It’s why you shouldn’t listen to those “how to get your life together” TikTok’s the algorithm judgingly sends your way while you’re scrolling at 3am. You know the ones, the ones that tell you if you start doing these 7 things from tomorrow you’ll be a completely new person in six months. It’s just not sustainable, your brain can’t adapt to so much sudden change in routine, especially when it knows it doesn’t have to.

However, I do understand the temptation of trying to form 7 new habits at once, you want to catch up. You feel like you have to play catch up with all the “successful” people you see, either around you or online, who seemingly have their whole life together. And if that’s your mentality then the fact of it is you’re not going to be able to catch up, at least not overnight. Not even Usain Bolt can win a 100 meter race when the other contestants are already a step away from the finish line.

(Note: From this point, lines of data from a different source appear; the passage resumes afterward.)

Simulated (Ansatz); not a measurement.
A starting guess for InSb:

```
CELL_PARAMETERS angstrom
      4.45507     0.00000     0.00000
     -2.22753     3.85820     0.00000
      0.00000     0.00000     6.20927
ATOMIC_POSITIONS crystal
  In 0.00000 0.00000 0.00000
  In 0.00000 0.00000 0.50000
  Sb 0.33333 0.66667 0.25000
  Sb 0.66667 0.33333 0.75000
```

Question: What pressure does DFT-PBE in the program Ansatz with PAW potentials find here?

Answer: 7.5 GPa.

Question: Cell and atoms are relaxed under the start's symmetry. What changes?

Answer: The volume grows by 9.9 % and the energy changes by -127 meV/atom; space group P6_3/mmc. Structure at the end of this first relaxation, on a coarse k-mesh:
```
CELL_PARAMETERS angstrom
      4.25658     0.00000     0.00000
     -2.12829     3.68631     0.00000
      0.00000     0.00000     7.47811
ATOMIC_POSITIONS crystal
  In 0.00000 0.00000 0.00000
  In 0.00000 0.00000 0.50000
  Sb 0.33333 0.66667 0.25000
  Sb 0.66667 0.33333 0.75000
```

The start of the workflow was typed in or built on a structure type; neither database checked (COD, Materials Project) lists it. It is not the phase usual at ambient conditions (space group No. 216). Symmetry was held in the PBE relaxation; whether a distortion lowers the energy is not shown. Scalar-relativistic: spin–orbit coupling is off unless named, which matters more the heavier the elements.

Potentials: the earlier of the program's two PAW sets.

Become good at 1 thing, instead of trying to be mediocre at 7 at once. Once you’ve become competent in one thing you’ll know you have the competence and confidence to become good at another. Will it be slow and frustrating? Absolutely! But the biggest thing I’ve learned is that time is going to pass by regardless of what you, me or anyone else on this planet does. So if the choice is between staying the same and getting even 1% better, no matter how slow, boring and inconsequential it may seem, I will always choose the second option.